Magnetic North Pole is ‘skittering’ away from Canada, towards Siberia
Researchers say it is moving at an ‘unusually high speed of about 50 km per year’
Say Canada is essentially losing a magnetic tug-of-war with Siberia
Researchers around the world are scrambling to update global models relied on by GPS navigation systems
By MARK PRIGG
10 January 2019
Earth’s magnetic fields are shifting – and scientists are unsure why.
Researchers say the magnetic North Pole is ‘skittering’ away from Canada, towards Siberia.
The problem has got so bad, researchers around the world are scrambling to update a global model of the fields.
Called the World Magnetic Model, it underlies all modern navigation, from the systems that steer ships at sea to Google Maps on smartphones.
The most recent version of the model came out in 2015, and it was supposed to last until 2020.
However, researchers say the magnetic field is changing so rapidly that they have to fix the model urgently.
It was due to be updated on the 15th January, but due to the US Government shutdown, that has already been delayed until the 30th.
The magnetic field is in a permanent state of flux.
Magnetic north wanders, and every few hundred thousand years the polarity flips so that a compass would point south instead of north.
‘The error is increasing all the time,’ Arnaud Chulliat, a geomagnetist at the University of Colorado Boulder and the National Oceanic and Atmospheric Administration’s (NOAA’s) National Centers for Environmental Information, told Nature.
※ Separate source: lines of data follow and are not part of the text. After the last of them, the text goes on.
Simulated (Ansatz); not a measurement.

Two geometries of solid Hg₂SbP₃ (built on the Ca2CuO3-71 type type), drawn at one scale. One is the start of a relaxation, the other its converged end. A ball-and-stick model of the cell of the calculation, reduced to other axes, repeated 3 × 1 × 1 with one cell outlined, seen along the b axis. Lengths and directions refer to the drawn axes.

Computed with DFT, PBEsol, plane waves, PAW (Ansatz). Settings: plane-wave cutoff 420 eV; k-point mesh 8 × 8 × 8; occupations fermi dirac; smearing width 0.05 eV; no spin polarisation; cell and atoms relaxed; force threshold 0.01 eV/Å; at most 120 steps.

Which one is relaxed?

‘In early 2018, as part of our regular assessment of the WMM, we found that the model exceeded its specification for declination only three years into the five-year WMM cycle,’ he told the American Geophysical Union meeting.
‘We investigated this error and tracked it down to the combined effect of a global geomagnetic acceleration pulse occurring in 2015-2016, and a fast-changing magnetic field in the North polar area.